Skip to contents

This function merges multiple NetCDF files from the same climate model, variable, frequency, scenario, and variant into single continuous time series files using CDO (Climate Data Operators). This is essential for creating uninterrupted time series from climate model outputs that are often split across multiple files.

Usage

htr_merge_files(hpc = NA, indir, outdir, year_start, year_end)

Arguments

hpc

Character string or NA. Indicates High Performance Computing mode:

  • NA: Standard processing mode

  • "array": HPC array job mode (requires file parameter)

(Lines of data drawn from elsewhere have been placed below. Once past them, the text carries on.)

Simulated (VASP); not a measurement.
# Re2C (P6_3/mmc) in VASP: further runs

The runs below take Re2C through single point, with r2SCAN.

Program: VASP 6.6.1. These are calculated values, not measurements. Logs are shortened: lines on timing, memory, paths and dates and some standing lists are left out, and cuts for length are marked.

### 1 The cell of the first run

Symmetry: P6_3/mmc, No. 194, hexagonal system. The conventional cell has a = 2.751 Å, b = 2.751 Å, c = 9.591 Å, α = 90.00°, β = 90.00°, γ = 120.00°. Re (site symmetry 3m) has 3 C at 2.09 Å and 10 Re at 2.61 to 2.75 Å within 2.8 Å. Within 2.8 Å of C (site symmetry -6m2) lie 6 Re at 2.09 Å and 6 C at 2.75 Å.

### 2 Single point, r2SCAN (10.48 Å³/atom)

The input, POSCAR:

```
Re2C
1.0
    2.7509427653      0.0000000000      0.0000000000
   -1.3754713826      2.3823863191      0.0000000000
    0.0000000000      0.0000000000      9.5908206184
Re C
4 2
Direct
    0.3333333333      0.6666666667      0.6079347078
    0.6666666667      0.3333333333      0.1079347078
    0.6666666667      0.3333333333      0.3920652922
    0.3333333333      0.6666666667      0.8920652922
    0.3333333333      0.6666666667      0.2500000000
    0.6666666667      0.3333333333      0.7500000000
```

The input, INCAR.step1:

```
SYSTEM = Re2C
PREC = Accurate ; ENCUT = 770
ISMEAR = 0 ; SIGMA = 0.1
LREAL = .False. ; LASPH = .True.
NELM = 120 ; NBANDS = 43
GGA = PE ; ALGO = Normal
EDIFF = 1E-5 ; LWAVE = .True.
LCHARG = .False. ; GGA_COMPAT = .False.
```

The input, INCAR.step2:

  • "parallel": HPC parallel mode

indir

Character string. Directory containing merged NetCDF files to be time-sliced. Files should be continuous time series created by htr_merge_files().

outdir

Character string. Directory where time-sliced files will be saved.

year_start

Numeric. Earliest year to include in the merged files. Files ending before this year (for historical data) will be excluded.

year_end

Numeric. Latest year to include in the merged files. Files starting after this year (for projection data) will be excluded.

Value

No return value. The function creates merged time series files in the specified output directory with filenames following the pattern: variable_frequency_model_scenario_variant_merged_YYYYMMDD-YYYYMMDD.nc

Details

Climate model data is typically provided as multiple files covering different time periods. This function combines these files into continuous time series using the CDO mergetime operator, which concatenates files along the time dimension.

The function:

  1. Extracts metadata (variable, frequency, scenario, model, variant) from all files

  2. Groups files by their metadata combinations

  3. Filters files based on the specified year range to avoid out-of-scope data

  4. Merges files for each group using cdo -L -selname,'variable' -mergetime

  5. Creates output filenames with "merged" and the full time range

The CDO command used is: cdo -L -selname,'variable' -mergetime input_files output_file

Where:

  • -L enables netCDF4 compression

  • selname ensures only the specified variable is retained

  • mergetime concatenates files along the time dimension

Note

  • Requires CDO (Climate Data Operators) to be installed and accessible from the system PATH

  • Input files must follow CMIP6 naming conventions for proper metadata extraction

  • Files are only merged if they don't already exist in the output directory

  • Uses parallel processing with (number of CPU cores - 2) workers

  • The -L flag enables netCDF4 compression for smaller output files

  • Automatically handles different time ranges for historical vs. projection scenarios

References

CDO User Guide: https://code.mpimet.mpg.de/projects/cdo/embedded/cdo.pdf CDO mergetime operator: https://code.mpimet.mpg.de/projects/cdo/embedded/cdo.pdf#page=102 CDO selname operator: https://code.mpimet.mpg.de/projects/cdo/embedded/cdo.pdf#page=126

Author

Dave Schoeman and Tin Buenafe

Examples

if (FALSE) { # \dontrun{
# Get a path to a temporary directory
temp_dir <- tempdir()

htr_merge_files(
  hpc = NA,
  indir = system.file("extdata", package = "hotrstuff"), # input directory
  outdir = file.path(temp_dir, "merged"), # output directory
  year_start = 1990, # earliest year across all the scenarios considered
  year_end = 2014 # latest year across all the scenarios considered
)
} # }